To Save Ourselves and Our Nations
Solemn Exposition and Eucharistic Adoration
is More Urgent Now Than Ever
by St. Peter Julian Eymard
As we noted in The Fatima Crusader Issue No. 13-14 Pope John Paul II has inaugurated for several years now, Solemn Public Exposition of the Most Blessed Sacrament every day in the Vatican Basilica of St. Peter’s. Also at Fatima, God sent St. Michael the Archangel to teach the three children at Fatima the vital importance of Eucharistic Adoration. In the book, Jesus Our Eucharistic Love, which is still available from The Fatima Crusader and which was sent out to most of our regular readers at the time Crusader No. 15 was sent, Father Stephen Manelli S.T.D. also explains further Eucharistic Adoration as it is taught by the Saints by word and example.
This article was written by St. Peter Julian in July, 1864. What the saint says of the 19th Century applies equally — even more fully — to our own day, and — what is more — society, today, has an even greater need of salvation. St. Peter Julian Eymard shows how Exposition of the Blessed Sacrament once saved Rome and France. Today, not only Rome, not only France, but the whole world is in peril! Should we not, then, make use again of Exposition and Adoration of the Blessed Sacrament, “this excellent means of salvation, which is now offered to Christian Society”?
We can rightly call the 19th Century the great century of the Holy Eucharist, just as it has been styled the century of Mary.
Never in all the past ages has the cult of the Blessed Sacrament flourished so conspicuously.
Solemn Exposition was rare, even in the ages of Faith. Perhaps there was some sort of misapprehension for the respect and majesty of the Sacrament of love, were it to be exposed too often to the piety of the faithful.
There was, then, no special need of this excellent means of salvation, the last, perhaps, which is now offered to Christian society. But today, Solemn Exposition of the Blessed Sacrament is the grace and need of our times.
Exposition is the sovereign grace, the life-blood of the Church and the faithful.
In 1810, when Rome, the city of the Prince of the Apostles, mourned over the exile and enslavement of her Pastor, and found no hope except in God, a few men found in Faith a thought which restored courage and confidence. “We will save Rome by the grace of adoration”, they said; “by this help we will bring back in triumph our beloved Pontiff.” This thought stirred men to the quick; they grouped together around the altar; the ecclesiastical authorities blessed and approved this work and it went into motion. Exposition began, and in November, 1810, this heavenly flame was lit, never to be extinguished. It became a powerful protection, a burning furnace; and Pius VII re-entered Rome in triumph, as would also, in later years, his worthy successor, Pope Pius IX.
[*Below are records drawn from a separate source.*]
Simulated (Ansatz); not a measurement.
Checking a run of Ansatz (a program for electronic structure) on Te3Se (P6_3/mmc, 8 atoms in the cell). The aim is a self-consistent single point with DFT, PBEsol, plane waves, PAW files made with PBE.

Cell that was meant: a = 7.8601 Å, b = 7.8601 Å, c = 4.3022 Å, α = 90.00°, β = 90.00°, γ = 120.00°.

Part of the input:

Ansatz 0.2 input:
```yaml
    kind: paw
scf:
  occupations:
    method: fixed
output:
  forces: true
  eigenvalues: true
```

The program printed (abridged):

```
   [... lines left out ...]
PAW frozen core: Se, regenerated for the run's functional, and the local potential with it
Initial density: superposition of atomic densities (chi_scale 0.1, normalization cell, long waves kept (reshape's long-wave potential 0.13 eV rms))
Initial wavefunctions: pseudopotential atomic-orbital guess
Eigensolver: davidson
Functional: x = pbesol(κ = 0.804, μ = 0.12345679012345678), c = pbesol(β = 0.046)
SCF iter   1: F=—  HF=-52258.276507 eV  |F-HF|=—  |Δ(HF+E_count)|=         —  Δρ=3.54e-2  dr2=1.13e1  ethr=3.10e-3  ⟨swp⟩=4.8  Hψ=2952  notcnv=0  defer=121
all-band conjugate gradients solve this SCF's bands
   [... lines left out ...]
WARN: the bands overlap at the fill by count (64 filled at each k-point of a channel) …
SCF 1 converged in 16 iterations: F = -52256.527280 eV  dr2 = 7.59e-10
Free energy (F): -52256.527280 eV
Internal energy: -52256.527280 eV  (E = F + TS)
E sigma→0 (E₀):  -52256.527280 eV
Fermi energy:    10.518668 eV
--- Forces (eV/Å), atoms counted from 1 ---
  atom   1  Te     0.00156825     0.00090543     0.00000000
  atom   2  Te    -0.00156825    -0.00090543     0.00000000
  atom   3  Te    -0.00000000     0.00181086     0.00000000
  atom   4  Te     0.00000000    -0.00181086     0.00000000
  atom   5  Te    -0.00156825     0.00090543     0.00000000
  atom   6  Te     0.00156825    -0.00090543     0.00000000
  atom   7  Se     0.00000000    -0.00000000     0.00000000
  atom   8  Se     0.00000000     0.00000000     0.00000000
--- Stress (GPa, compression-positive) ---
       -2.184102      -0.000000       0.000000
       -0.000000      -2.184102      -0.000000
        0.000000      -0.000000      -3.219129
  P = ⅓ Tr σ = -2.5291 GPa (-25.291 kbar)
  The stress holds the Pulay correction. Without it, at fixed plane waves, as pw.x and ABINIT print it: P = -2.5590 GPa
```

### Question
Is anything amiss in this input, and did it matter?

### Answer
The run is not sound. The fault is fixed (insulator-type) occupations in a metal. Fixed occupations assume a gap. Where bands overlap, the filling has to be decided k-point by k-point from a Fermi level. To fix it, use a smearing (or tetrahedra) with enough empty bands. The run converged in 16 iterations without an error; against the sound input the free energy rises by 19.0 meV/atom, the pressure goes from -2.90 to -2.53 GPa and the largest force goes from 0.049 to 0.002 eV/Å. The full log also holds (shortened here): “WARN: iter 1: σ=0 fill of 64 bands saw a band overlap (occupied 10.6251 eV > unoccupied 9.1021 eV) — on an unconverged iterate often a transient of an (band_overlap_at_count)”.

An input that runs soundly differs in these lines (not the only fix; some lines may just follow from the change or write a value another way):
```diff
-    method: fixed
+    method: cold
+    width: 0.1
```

How can things be otherwise. Jesus Christ, the eternal Pontiff, possessed a throne surrounded with love and veneration in the old city of the Popes, and His Vicar on earth would moan in exile! No, no, these two thrones, that of the Savior and that of His august representative, must stand side by side; the one must raise or sustain the other. You see how powerful is the work of the Forty Hours.
In 1848, once more, Rome was trampled underfoot by hatred and impiety. Monsignor Palmer was murdered at the very feet of the Pope, though it was at the Pontiff that the blow was aimed. The Quirinal was set on fire, churches desecrated, religious Orders were persecuted. The revolution had triumphed and dispossessed the Pope of his lands, and the Pope took the road into exile. But those fiends had forgotten something. They forgot to put out the fire which would consume and exterminate them — the fire of perpetual adoration. The Divine Host of propitiation had remained exposed in the heart of Rome, to protect and defend the city, and prepare the triumphal entry of Pius XI to Saint Peter’s.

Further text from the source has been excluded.